"I never encountered, in state and federal politics, activities as aggressive as at the University of Florida.” —Bob Graham, former U.S. senator and former governor of Florida

The adage goes that those who do not learn from history are doomed to repeat it. Here at UF, we seem to be stuck in an insidious Möbius strip of our own design: Every few years we or another publication write on a controversy regarding “the System.” Students and alumni, outraged by the corruption and undemocratic one-party rule of UF Student Government, vow to do something, anything, to change the way things are. Failing to mobilize en masse, the System works the way it is supposed to, and the Greek interests that have dominated SG for decades remain in power. Disenchanted and disillusioned students graduate, the name of the ruling party changes, and a brand new class of baby Gators matriculate to UF only to do it all over again.

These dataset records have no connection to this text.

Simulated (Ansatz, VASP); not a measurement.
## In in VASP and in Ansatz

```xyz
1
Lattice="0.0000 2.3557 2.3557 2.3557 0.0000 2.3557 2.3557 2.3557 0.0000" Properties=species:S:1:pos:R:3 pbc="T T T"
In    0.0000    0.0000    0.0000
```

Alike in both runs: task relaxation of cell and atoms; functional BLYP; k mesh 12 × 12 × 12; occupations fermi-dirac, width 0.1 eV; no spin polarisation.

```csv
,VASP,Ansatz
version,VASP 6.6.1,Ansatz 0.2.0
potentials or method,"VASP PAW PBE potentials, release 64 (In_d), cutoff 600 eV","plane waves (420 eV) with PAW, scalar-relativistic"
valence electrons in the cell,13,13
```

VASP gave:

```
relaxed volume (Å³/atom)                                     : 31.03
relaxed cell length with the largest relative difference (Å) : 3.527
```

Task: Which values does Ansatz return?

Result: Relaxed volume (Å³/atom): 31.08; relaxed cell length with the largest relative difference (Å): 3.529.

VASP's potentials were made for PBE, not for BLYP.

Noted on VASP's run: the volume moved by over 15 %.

For those of you who are unaware, the System is the name used to refer to the coalition of Greek houses, Florida Blue Key  and extracurricular organizations that, for decades, have successfully kept SG seats and positions in prominent organizations, such as SG Productions or Accent, and access to coveted funds among themselves. At this point in our university’s history, the System’s existence is a relatively noncontroversial open secret: Thesis papers have been written on it, and publications all over the state have reported on it for decades. If you don’t believe us, a cursory Google of “uf sg corrupt” or “florida blue key the system” should bring you up to speed.

Just as the Unite Party became the Swamp Party, the remarkable ascension of outside challenger Access Party last Spring necessitated yet another rebranding for System interests, this time in the guise of the Impact Party. We all know the details: Campaigning on a platform of disrupting gridlock in SG — gridlock in this case translating to actual debate in the Senate, rather than uniform rule — Impact successfully wrested power back and restored the natural order of things.

For argument’s sake, we’re willing to consider the possibility that maybe, just maybe, if the System acted with a degree of transparency or were willing to open up its ranks, we’d be more tolerant of their hegemonic aspirations. Unfortunately, the parties involved not only continue to deny the existence of the System, but actively work to suppress non-Greek voter mobilization. As we have thoroughly covered over the last two weeks, it has been a years-long struggle to add online voting to SG elections. If we may invoke DJ Khaled for a moment, they don’t want you to vote. From withholding meals to restricting party privileges unless their members bring in “I Voted” stickers, or even the obvious and simple-yet-effective method of stuffing the party ticket with members who belong to Greek organizations, UF’s fraternities and sororities are far more effectual at mobilizing their constituency to go to the ballot box. This is no mistake, as it is their interests that are directly, well, at stake. Making the process easier for the other 90 percent of UF’s students by allowing online voting represents a grave threat to the System’s institutionalization, and they have fought tooth and nail to prevent it from happening.

When you fill out the ballot boxes next Tuesday and Wednesday, we ask that you vote with your conscience, not by your organization’s allegiances, or because your friend urged you to vote one way or the other; democracy should serve the people, not just the privileged.